Focusing on Problem Aging
I’m working in a software company which develops products in the domain of unified communication and contact center. One of our focus areas is quality. Not just quality, but quality built-in. Quality is something we don’t compromise on. The teams are encouraged to fix problems as they detect it — push for zero defects approach.
Before we drill down to why it is important to fix problems as soon as we can and not let them age, I want to say that this was not a trivial approach for teams that were used to work in a traditional software development approach (AKA waterfall). Most of our teams used to handle the defects and problems in the “hardening cycle” that came always at the end of the release. Some teams also struggled to give proper attention to defects coming from customers, as there was a pressure to deliver more features into the products.

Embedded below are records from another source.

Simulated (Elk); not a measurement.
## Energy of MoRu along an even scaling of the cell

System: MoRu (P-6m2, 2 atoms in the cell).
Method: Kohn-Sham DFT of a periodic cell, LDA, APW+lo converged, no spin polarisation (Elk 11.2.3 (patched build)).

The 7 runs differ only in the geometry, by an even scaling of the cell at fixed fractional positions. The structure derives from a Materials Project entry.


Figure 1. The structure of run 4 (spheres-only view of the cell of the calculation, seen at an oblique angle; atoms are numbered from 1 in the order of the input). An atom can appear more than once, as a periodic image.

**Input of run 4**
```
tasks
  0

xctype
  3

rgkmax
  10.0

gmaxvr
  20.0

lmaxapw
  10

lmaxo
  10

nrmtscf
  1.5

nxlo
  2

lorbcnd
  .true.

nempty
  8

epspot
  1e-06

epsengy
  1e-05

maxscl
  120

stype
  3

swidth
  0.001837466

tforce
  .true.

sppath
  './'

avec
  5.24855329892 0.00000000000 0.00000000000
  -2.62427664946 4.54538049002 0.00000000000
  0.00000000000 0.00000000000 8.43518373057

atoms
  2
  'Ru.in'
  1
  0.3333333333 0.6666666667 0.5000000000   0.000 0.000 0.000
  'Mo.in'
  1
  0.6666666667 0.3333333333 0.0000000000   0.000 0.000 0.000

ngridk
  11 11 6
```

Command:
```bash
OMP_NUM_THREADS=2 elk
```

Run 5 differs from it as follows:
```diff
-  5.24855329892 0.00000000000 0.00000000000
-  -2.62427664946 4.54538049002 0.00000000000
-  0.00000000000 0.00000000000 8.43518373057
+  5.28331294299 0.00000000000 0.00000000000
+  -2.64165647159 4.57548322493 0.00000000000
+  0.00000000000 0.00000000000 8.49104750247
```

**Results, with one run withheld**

As soon as we shifted into agile software delivery approach, we have worked hard on the quality aspect. We worked with the teams to deliver work-items that had no defects, within every sprint. This required building teams that contain both testers and developers. Moreover, everyone on the team owned the quality and contributed to the testing effort (preferably automatic testing and TDD/BDD). For defects that escaped and came from outside the team, we made sure that team has enough capacity to tackle those throughout the sprint.
Quality was so important for us in two aspects. The first aspect was reducing cost by eliminating waste— the more time elapsed from the moment the defect was created to the moment the defect was fixed, the greater the waste is. The increase in waste is exponential to the time elapsed. This means we need to find the defects as soon as we can, and fix them as soon as we find them.
The second aspect was that the longer the customer waits for a defect resolution, the more unsatisfied the customer is. Any defect that is found by our customers should get the proper attention. We don’t want to let those defects to age and we don’t want to let our customers to wait too long. The big question was how should we manage that — how do we prevent problems from getting old in our system?
The first approach we took was measuring our defects queue size. We have built defects trending graphs that showed how many defects are still open at any given day. Our target was reducing the total number of defects. We have started with couple of hundred defects. We reduced our velocity for feature delivery to allow proper capacity for handling the defects. After 6–12 month we reduced the defect count to just a few dozens of defects. At this point, we decided to increase our features velocity while maintaining the same level of defects queue (not letting the number of defects increase). We figured out that having a few dozens of defects at any given time is good enough — we fix some while new ones are being created.
Apparently, maintaining the same size of the defects queue wasn’t good enough. Our customer support folks told us that the age of the defects plays a big role in customer satisfaction. They told us they expect two main things from our engineering department: (1) initial response time of up to 3 days for any customer defect (2) a fix as soon as we can.
For that to happen we changed a few things in the way we operate. First, we worked with our teams to have response time of up to 3 days for any customer defect. As we know that context switching is a killer for productivity, we have set a ground rule that every time a team member finishes a work-item in the sprint, that team member takes a look at the defects waiting for response, and picks up one before moving to the next work-item in the sprint. We also worked with teams to slice the work-items small enough to be time boxed by a few days each. This ensured that we don’t do context switching too often and that we provide fast initial response to defects.
Second, we had to track the defects aging time, to make sure our total aging time is not increasing and that our average aging time is not increasing. This should make sure we have the right focus not only on the total number of defects, but also on the time of the defects. We have recently started to monitor that, and it triggered a change in our behavior. Instead of mostly looking on the fresh defects, we started to watch those old defects that lingered behind. We realized that for each of those defects there is an unsatisfied customer attached to it, which maybe already gave up on our product.
I like the behavior change that was triggered as result of monitoring the defect time and I intend to keep using it. If I would do it all over again, I would probably watch that earlier in the process, but not before making sure the defects database is clean. By saying clean, I mean there is no non-relevant defects there (obsolete defects, defects that were already fixed, etc). So the strategy I would recommend is: clean your defects database, monitor the defects queue AND the defects time (total age + average age).